Law/Justice

Why Are More Americans Than Ever Getting Busted?

The ever-expanding police state.

By J.D. Tuccille

Reason

With the crime rate continuing its decades-long slide, why are arrests way up? The answer matters, because arrest records—and subsequent convictions—tend to cast a shadow, limiting people’s options and reducing their income for the rest of their lives. That is, if they still have lives; interactions with the police can be dangerous and even lethal, which is another reason to worry about the growing frequency with which cops slap on the cuffs.

You and your kids are a lot more likely to get busted than your grandparents ever were.

“Americans are experiencing higher rates of arrests and convictions by age 26 than did members of the generations before them,” according to a recent RAND Corporation research brief that draws from a full study published in Crime & Delinquency. “Americans ages 26–35 were 3.6 times more likely to have been arrested by 26 when compared with those who were age 66 and older.”

As a result, about 6.4 percent of Americans born before 1949 have been arrested, compared to about 23 percent of those born between 1979 and 1988.

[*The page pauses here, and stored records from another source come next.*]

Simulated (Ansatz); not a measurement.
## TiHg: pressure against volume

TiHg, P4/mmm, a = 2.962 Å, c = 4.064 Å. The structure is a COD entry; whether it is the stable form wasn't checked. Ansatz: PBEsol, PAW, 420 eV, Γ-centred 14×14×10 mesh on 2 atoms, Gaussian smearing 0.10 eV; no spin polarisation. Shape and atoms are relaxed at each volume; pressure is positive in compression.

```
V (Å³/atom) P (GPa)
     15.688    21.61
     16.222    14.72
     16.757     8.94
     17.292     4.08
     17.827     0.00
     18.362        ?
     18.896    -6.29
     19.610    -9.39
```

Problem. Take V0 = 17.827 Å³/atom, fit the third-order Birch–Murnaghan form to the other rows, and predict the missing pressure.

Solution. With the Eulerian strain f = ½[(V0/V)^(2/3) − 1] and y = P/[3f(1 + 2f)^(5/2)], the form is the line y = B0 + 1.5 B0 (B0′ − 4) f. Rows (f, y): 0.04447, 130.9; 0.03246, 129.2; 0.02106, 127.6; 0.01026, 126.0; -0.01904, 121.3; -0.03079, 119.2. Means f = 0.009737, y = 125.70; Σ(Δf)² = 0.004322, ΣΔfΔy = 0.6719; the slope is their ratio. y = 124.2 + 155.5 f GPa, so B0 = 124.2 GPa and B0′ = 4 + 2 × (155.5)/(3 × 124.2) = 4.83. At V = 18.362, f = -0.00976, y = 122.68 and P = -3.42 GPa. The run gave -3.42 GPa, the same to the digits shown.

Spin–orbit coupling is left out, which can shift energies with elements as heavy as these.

That might be acceptable if we were talking about dangerous criminals whose arrests contributed to the decline of the violent crime rate by another 3.3 percent from 2017 to 2018 (and of the property crime rate by even more), according to the latest FBI figures. That welcome decline is in addition to the reduction of violent crime by roughly half since 1993. And some of those sorts of criminals are in the mix.